Local limit theorems for subgraph counts

TL;DR

This paper develops a comprehensive framework combining Fourier analysis, decoupling, and hypercontractivity to establish local limit theorems for subgraph counts in random graphs, addressing anticoncentration and providing counterexamples.

Contribution

It introduces new methods for local limit theorems in graph statistics, extends previous results, and clarifies the limitations of anticoncentration in certain graph models.

Findings

Established local CLT for connected subgraph counts in G(n,p)
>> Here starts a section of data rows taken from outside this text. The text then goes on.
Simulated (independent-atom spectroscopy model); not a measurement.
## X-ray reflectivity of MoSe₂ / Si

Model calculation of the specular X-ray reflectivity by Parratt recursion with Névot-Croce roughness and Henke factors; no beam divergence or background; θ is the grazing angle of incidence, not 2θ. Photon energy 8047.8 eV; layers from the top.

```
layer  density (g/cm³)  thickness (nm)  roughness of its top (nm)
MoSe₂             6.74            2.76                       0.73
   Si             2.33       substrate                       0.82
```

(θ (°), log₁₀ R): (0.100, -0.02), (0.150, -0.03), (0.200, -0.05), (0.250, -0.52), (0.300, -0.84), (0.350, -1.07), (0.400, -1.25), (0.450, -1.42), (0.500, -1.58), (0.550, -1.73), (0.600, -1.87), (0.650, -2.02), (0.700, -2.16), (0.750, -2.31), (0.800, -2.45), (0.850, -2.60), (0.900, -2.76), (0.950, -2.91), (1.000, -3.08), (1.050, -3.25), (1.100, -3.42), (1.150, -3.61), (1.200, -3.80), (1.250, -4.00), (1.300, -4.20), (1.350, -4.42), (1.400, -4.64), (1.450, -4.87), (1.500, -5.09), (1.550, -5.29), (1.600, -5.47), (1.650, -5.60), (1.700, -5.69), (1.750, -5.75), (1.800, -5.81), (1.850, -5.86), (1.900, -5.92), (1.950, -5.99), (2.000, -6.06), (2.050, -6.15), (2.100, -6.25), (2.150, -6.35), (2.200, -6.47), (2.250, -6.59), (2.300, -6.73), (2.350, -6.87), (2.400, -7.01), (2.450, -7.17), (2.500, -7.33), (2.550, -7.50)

Derived local limit theorem for induced subgraph counts with restrictions on p

Provided counterexamples showing anticoncentration fails in specific graph scenarios

Abstract

We introduce a general framework for studying anticoncentration and local limit theorems for random variables, including graph statistics. Our methods involve an interplay between Fourier analysis, decoupling, hypercontractivity of Boolean functions, and transference between ``fixed-size'' and ``independent'' models. We also adapt a notion of ``graph factors'' due to Janson. As a consequence, we derive a local central limit theorem for connected subgraph counts in the Erd\H{o}s-Renyi random graph $G(n,p)$, building on work of Gilmer and Kopparty and of Berkowitz. These results improve an anticoncentration result of Fox, Kwan, and Sauermann and partially answers a question of Fox, Kwan, and Sauermann. We also derive a local limit central limit theorem for induced subgraph counts, as long as $p$ is bounded away from a set of ``problematic'' densities, partially answering a question of Fox, Kwan, and Sauermann. We then prove these restrictions are necessary by exhibiting a disconnected graph for which anticoncentration for subgraph counts at the optimal scale fails for all constant $p$, and finding a graph $H$ for which anticoncentration for induced subgraph counts fails in $G(n,1/2)$. These counterexamples resolve anticoncentration conjectures of Fox, Kwan, and Sauermann in the negative. Finally, we also examine the behavior of counts of $k$-term arithmetic progressions in subsets of $\mathbb{Z}/n\mathbb{Z}$ and deduce a local limit theorem wherein the behavior is Gaussian at a global scale but has nontrivial local oscillations (according to a Ramanujan theta function). These results improve on results of and answer questions of the authors and Berkowitz, and answer a question of Fox, Kwan, and Sauermann.